At another point during the event, the award-winning actor called the United States “a material, a militaristic and, frankly — let’s call a spade a spade — a racist society.”
A spokesperson for A&M said they had no prior knowledge of Glover’s speech, which can be viewed on YouTube. But not here.
This isn’t the first time I’ve seen Glover put everything in the context of black exploitation.

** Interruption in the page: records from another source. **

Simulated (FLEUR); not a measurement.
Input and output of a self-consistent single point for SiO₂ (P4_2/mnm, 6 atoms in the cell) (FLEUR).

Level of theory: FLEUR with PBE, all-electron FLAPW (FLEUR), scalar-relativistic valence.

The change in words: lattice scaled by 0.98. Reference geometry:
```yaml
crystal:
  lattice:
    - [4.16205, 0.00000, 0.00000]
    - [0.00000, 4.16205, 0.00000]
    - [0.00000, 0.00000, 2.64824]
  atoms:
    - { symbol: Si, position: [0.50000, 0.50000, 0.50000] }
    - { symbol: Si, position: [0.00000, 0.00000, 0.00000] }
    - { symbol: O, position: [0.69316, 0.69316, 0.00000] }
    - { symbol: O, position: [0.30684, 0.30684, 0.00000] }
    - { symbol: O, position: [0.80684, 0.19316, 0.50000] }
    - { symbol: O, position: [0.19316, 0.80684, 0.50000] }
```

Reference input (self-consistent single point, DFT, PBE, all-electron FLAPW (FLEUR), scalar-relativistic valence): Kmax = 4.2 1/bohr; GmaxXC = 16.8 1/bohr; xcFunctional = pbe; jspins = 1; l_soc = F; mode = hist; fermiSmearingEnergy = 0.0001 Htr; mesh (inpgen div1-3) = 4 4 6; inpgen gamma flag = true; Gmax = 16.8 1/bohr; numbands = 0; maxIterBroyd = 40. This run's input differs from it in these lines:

The first half of Glover’s bio blurb at Filmreference.com:
Nationality: American. Born: San Francisco, California, 22 July 1947. Education: San Francisco State University, degree in economics; studied acting at Black Actors’ Workshop, American Conservatory Theatre, beginning in 1975. Family: Married Asake Bomani, 1975; children: Mandisa. Career: Actor. Began acting in the late 1960s with San Francisco State University’s Black Students Union; evaluator of social programs, City of Berkeley, California; researcher, Office of the Mayor, San Francisco, California, 1971–75; recorded books on tape for children and adults, including Long Walk to Freedom (reading of Nelson Mandela’s autobiography), Time Warner Audio Books, 1996;
Danny Glover’s world is colored black. Everything he does, sees, is black. And because he’s a leftist, it’s also the doctrine of victim. What he’s just done is couple firearms with evil intent.
When reading about this sort of thing I wonder what would happen if everyone suddenly lost their memories. Think about it… We would be friends and neighbors based on what matters: how we treat each other. Today. It could never be about things that happened to our ancestors hundreds of years ago, but in the here and now.
I must tell you, sometimes I’m happy to be adopted.